I had a good conversation with my dad about religion and community and self-direction and integrity (the usual). I made a lot of tentative plans to hang out back in the real world. I introduced S to a lot of people, and I feel like she got a good sense of the group. Whether I have any more involvement with the Quakers, she'll understand where this part of me comes from. And that's worth a lot.
What's the oldest digital camera photo you have on your computer? When is it from? Let's see it!
I first bought a digital camera at the beginning of 2003. I've gone through a couple of hard drives since then, so I'm not sure of timestamps, but this was one of the first pictures I took -- my little studio apartment in Berkeley.
The oldest picture I can find on my computer -- digital or not -- is scanned, and was taken at least 15 years ago:
I decided not to go anywhere for the 4th. I like fireworks. They're pretty. But it just doesn't seem worth the traffic and parking and crowds, and I was out a lot this past weekend... so it was nice to have a quiet, relaxing night at home.
People were setting off firecrackers and fireworks in the street, on the sidewalk... occasionally they'd aim badly and hit a tree. I went out for a few minutes and took a video with my digital camera. I tried to upload that this morning, but it looks like Vox didn't like something about the format, so I'll try again later. It's pretty low-quality -- digital, nighttime, rapid motion, etc. But you can get the idea.
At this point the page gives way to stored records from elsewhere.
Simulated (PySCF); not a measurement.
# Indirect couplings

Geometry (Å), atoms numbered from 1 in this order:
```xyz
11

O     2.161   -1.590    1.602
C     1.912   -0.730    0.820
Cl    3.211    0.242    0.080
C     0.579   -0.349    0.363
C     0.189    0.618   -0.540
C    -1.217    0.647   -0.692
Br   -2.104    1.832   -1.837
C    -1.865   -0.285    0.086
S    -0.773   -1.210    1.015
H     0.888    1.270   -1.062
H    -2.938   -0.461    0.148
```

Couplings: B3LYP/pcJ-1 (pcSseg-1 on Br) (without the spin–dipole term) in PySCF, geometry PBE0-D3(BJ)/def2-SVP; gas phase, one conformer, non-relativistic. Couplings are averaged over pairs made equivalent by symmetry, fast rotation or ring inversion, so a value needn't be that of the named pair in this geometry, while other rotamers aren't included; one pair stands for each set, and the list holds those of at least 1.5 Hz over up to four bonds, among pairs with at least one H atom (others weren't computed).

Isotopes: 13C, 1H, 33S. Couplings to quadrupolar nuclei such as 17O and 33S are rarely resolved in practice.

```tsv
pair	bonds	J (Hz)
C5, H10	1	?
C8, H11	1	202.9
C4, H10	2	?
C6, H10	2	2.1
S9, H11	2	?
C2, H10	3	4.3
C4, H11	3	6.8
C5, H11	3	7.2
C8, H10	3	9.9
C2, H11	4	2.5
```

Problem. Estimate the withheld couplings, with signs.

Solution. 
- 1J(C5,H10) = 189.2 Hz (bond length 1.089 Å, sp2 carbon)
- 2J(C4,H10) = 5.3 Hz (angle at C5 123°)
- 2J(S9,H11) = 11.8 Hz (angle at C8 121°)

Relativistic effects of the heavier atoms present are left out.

This doesn't surprise me that much... my neighborhood's always noisy, and they've been setting off occasional firecrackers for the past week or so. But this was pretty crazy to watch. And occasionally someone would set something on fire and start yelling for water -- I heard that a couple of times after I went to bed.
Saturday was a beach bbq at Leo Carillo -- there were a lot of people there, and it was fun despite being too windy to do much (play frisbee or volleyball, for example). Saw a few friends I don't see often, which was nice. A couple of friends brought a kayak, and made an abortive launch attempt from a small rocky section of beach -- they ended up just playing around with it in a little landlocked cove.
Sunday was Jen's birthday, and we went to the San Diego Zoo. A bit of a drive (I haven't been to San Diego before) and pretty hot and crowded, but it was a nice trip overall. Jen got to visit the petting zoo, which is a vital part of her zoo experience.
I took a number of photos, both days, and will have them online soon. I've avoided using Flickr for a long time, preferring my friend's Gallery setup, but I've been seduced by the not particularly dark side. So I think I'll start adding some of my photos to Flickr when I upload, as well as to the Gallery. I'll include a few here when they're up -- after all, I have to try out Vox's terribly exciting Flickr integration.
Side note: I tried out the "what celebrity do you most resemble" page with my Vox headshot, and it said I was a 55% match with Selma Blair. Maybe I should try a different picture.
I skipped the "favorite recipe" QOTD, because I don't have any favorite fancy recipes -- most of my favorite foods are pretty simple. But while reading about others' favorites, I remembered something I used to make as a kid.
When I was about 12, I would make "wake-up juice". If I recall correctly, this concoction was about 2/3 vinegar, 1/3 lemon juice, heavily salted, with some added tabasco sauce. I think I liked the idea more than the drink, although I did really like sour / acidic tastes. It's a wonder I have any stomach lining left.